The Scala research group at EPFL is excited to announce that they have won a 5 year European Research Grant  of over 2.3 million Euros to tackle the "Popular Parallel Programming" challenge. This means that the Scala team will nearly double in size to pursue a truly promising way for industry to harness the parallel processing power of the ever increasing number of cores available on each chip.
As you can see from a synopsis of the proposal , Scala will be providing the essential mechanisms to allow a simpler programming model for common problems that benefit from parallel processing. The principal innovation is to use "language virtualization", combining polymorphic embeddings with domain-specific optimizations in a staged compilation process. In a first step DSLs are expressed as high-level libraries in a common host language, namely Scala. This neatly solves the tooling and interoperability problems. DSLs can be designed for application areas such as machine learning, fluid dynamics, analytics, financial modeling and visualization yet share a common optimization techniques, scheduling methods, hardware targets and interoperate.

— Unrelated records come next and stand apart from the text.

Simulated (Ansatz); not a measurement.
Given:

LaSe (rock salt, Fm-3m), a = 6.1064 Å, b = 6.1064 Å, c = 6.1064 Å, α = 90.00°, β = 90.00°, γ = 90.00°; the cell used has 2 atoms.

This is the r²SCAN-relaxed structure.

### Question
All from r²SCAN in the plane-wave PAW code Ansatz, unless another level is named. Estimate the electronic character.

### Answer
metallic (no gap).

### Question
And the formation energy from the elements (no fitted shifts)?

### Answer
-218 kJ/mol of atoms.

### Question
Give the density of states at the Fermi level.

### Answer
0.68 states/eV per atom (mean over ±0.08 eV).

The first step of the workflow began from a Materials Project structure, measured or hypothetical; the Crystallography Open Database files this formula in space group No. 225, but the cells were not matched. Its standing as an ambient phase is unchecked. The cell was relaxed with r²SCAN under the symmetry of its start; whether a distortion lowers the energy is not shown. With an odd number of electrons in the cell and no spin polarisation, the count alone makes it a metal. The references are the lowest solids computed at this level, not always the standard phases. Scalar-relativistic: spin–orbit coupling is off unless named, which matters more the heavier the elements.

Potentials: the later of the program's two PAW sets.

The EPFL project is being accomplished in close collaboration with the groups of Prof. Olukotun, Hanrahan, and Aiken in Stanford University's Pervasive Parallelism Lab . There they will embed a number of their parallel DSLs into Scala using the polymorphic embedding technique and provide their scheduling technology and code generators for CUDA and C/MPI. The approach allows the distributed hardware expertise of the Stanford group to be encoded in libraries that the DSL creators use to support a specific problem domain. Once done this provides a foundation set of libraries for other DSL designers to use. EPFL and Stanford have published a joint paper outlining their technical approach  at the SPLASH 10 conference. An overview as a slide presentation  is also available.
Their common project aims to make it much simpler for programmers in a given domain to express their problems in a way that enables massive parallelization in heterogeneous computer architectures and provides the DSL designers with a set of re-usable components that allows new domains to be added with the minimum effort.
In the short term Scala 2.9 will already start using multiple cores to increased performance using parallel collections. As this extensive new research project matures we are looking forward to future versions of Scala incorporate these new high performance features. With this significant new research investment Scala's long term support is further assured and developers can look forward to continued state-of-the-art performance improvements.
In selecting the proposal from the many presented the ERC reviewers said:
"The Popular Parallel Programming challenge to which the proposal refers is the single most important problem facing the global IT industry. Without significant progress, there is a considerable risk that the underlying business model, in which hardware performance developments enable improved software which drives purchases of new hardware, will be broken. Industry giants, including Microsoft and Intel, are well aware of this, and devote considerable resources to funding research in the area. The work proposed here describes an ambitious but coherent attempt to address the issues and consequently, if successful, would be of enormous value, both intellectually and industrially. There is not any other ongoing project which attempts to integrate developments in the necessary range of sub-disciplines. The proposed methodology is sound and builds upon developments in a number of related areas, incorporating world-leading expertise within the core team and collaborators."